If you mean that we should explicitly state that MSI is possibly
supported then I don't think it is very relevant here. If we decide to
test and enable it in the future, then the new quirk (which would only
disable MSI-x) would reflect the fact that MSI works. Sounds ok?

> Especially given that the device id
> may be used on other device types - implying that a use-case for this
> may later arise.
>
Not sure I understood that last line. This patch is relevant only for
the BRIDGE class 0x0031 device. The other device types, which (sadly)
happen to re-use the dev_id, have are totally different and shouldn't
be mixed in here.

> >
> > For future knowledge, how can just MSI-X be disabled?
> > I see that in pcie_port_enable_irq_vec(), the pcieport driver calls
> > pci_alloc_irq_vectors() with PCI_IRQ_MSIX | PCI_IRQ_MSI. And
> > internally, both __pci_enable_msix_range() and
> > __pci_enable_msi_range()
> > use pci_msi_supported() which doesn't differentiate between MSI and
> > MSI-x.
>
> The documentation [1] would suggest that once upon a time
> pci_disable_msix
> was used - but now should let pci_alloc_irq_vectors cap the max
> number
> of vectors. However in your case it's the PCIe port driver that is
> attempting
> to allocate MSI-X's and so the solution isn't an obvious one.
>
> Setting dev->msix_enabled to false (i.e. through pci_disable_msix)
> would
> result in an un-necessary WARN_ON_ONCE.

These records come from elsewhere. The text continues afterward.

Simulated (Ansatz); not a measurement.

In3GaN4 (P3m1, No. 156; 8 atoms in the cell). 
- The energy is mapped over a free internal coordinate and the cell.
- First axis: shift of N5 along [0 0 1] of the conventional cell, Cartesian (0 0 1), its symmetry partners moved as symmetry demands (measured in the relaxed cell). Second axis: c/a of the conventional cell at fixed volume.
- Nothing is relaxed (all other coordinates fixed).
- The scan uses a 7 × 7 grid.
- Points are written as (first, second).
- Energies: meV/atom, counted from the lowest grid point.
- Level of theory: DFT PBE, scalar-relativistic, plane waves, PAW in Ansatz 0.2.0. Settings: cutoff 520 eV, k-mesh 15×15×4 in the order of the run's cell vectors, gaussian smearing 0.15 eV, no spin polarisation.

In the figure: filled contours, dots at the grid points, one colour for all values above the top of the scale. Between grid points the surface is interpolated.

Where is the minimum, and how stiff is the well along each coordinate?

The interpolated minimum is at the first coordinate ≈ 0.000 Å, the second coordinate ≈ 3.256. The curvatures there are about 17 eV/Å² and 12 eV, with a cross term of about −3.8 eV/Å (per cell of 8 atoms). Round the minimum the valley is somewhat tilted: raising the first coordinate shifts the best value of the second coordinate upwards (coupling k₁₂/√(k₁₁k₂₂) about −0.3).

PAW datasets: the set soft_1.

Per my understanding, it seems that dev->msix_enabled indicates if the
MSI-X capability has already been enabled or not, and not as an
indication if it is supported by the device. If that is the case, then
not sure pci_disable_msix() would result in the desired effect.

> I think you'd need to ensure
> devi->msix_cap is NULL (which makes sense as your hardware shouldn't
> be
> exposing this capability).
>
> I guess the right way of achieving this would be through a quirk,
> though you'd
> be the first to do this and you'd have to ensure the quirk runs
> before
> anyone tests for msix_cap.
>
> That's my view, though others may have different suggestions.
>
I think that maybe a dev->no_msix field should be added and then a
corresponding pci_msix_supported() function as well. I'd be glad to
take it offline or on a dedicated thread, but it shouldn't block this
patchset.

> [1] Documentation/PCI/msi-howto.rst
>
> Thanks,
>
> Andrew Murray
>
> >
> > > Thanks,
> > >
> > > Andrew Murray
> > >
> > > > +}
> > > > +DECLARE_PCI_FIXUP_CLASS_FINAL(PCI_VENDOR_ID_AMAZON_ANNAPURNA_L
> > > > ABS,
> > > > 0x0031,
> > > > + PCI_CLASS_BRIDGE_PCI, 8,
> > > > quirk_al_msi_disable);
> > > > #endif /* CONFIG_PCI_MSI */
> > > >
> > > > /*
> > > > --
> > > > 2.17.1
> > > >